For request-response traffic, when the receiver uses Delayed ACKs, a response to a data message can piggyback an ACK, as long as the latter is sent before the Delayed ACK timer expires, thus avoiding unnecessary ACKs without payload. Disabling Delayed ACKs at the request sender allows an immediate ACK for the data segment carrying the response.
The RTO calculation is one of the fundamental TCP algorithms [
RFC 6298]. There is a fundamental trade-off: a short, aggressive RTO behavior reduces wait time before retransmissions, but it also increases the probability of spurious timeouts. The latter leads to unnecessary waste of potentially scarce resources in CNNs such as energy and bandwidth. In contrast, a conservative timeout can result in long error recovery times and, thus, needlessly delay data delivery.
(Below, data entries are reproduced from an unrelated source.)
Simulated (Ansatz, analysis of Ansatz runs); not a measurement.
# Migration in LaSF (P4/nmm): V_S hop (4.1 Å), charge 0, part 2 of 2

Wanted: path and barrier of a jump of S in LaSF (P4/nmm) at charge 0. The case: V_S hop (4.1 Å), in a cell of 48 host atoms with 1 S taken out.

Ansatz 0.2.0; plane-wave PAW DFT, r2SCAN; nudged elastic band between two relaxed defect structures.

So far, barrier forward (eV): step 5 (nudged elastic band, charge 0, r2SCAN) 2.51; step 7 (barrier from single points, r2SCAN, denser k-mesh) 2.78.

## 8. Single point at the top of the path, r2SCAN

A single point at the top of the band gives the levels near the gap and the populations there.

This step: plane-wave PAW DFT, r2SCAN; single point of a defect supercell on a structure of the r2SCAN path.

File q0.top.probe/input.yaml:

If a TCP sender uses a very small window size, and it cannot benefit from Fast Retransmit and Fast Recovery or SACK, the RTO algorithm has a large impact on performance. In that case, RTO algorithm tuning may be considered, although careful assessment of possible drawbacks is recommended [
RFC 8961].
As an example, adaptive RTO algorithms defined for CoAP over UDP have been found to perform well in CNN scenarios [
Commag] [
CORE-FASOR].
This section summarizes some widely used techniques to improve TCP, with a focus on their use in CNNs. The TCP extensions discussed here are useful in a wide range of network scenarios, including CNNs. This section is not comprehensive. A comprehensive survey of TCP extensions is published in
RFC 7414 [
RFC 7414].
Devices that have enough memory to allow a larger (i.e., more than 3 MSS of data) TCP window size can leverage a more efficient loss recovery than the timer-based approach used for a smaller TCP window size (see
Section 3.2.1) by using Fast Retransmit and Fast Recovery [
RFC 5681], at the expense of slightly greater complexity and Transmission Control Block (TCB) size. Assuming that Delayed ACKs are used by the receiver, a window size of up to 5 MSS is required for Fast Retransmit and Fast Recovery to work efficiently: in a given TCP transmission of full-sized segments 1, 2, 3, 4, and 5, if segment 2 gets lost, and the ACK for segment 1 is held by the Delayed ACK timer, then the sender should get an ACK for segment 1 when 3 arrives and duplicate ACKs when segments 4, 5, and 6 arrive. It will retransmit segment 2 when the third duplicate ACK arrives. In order to have segments 2, 3, 4, 5, and 6 sent, the window has to be of at least 5 MSS. With an MSS of 1220 bytes, a buffer of a size of 5 MSS would require 6100 bytes.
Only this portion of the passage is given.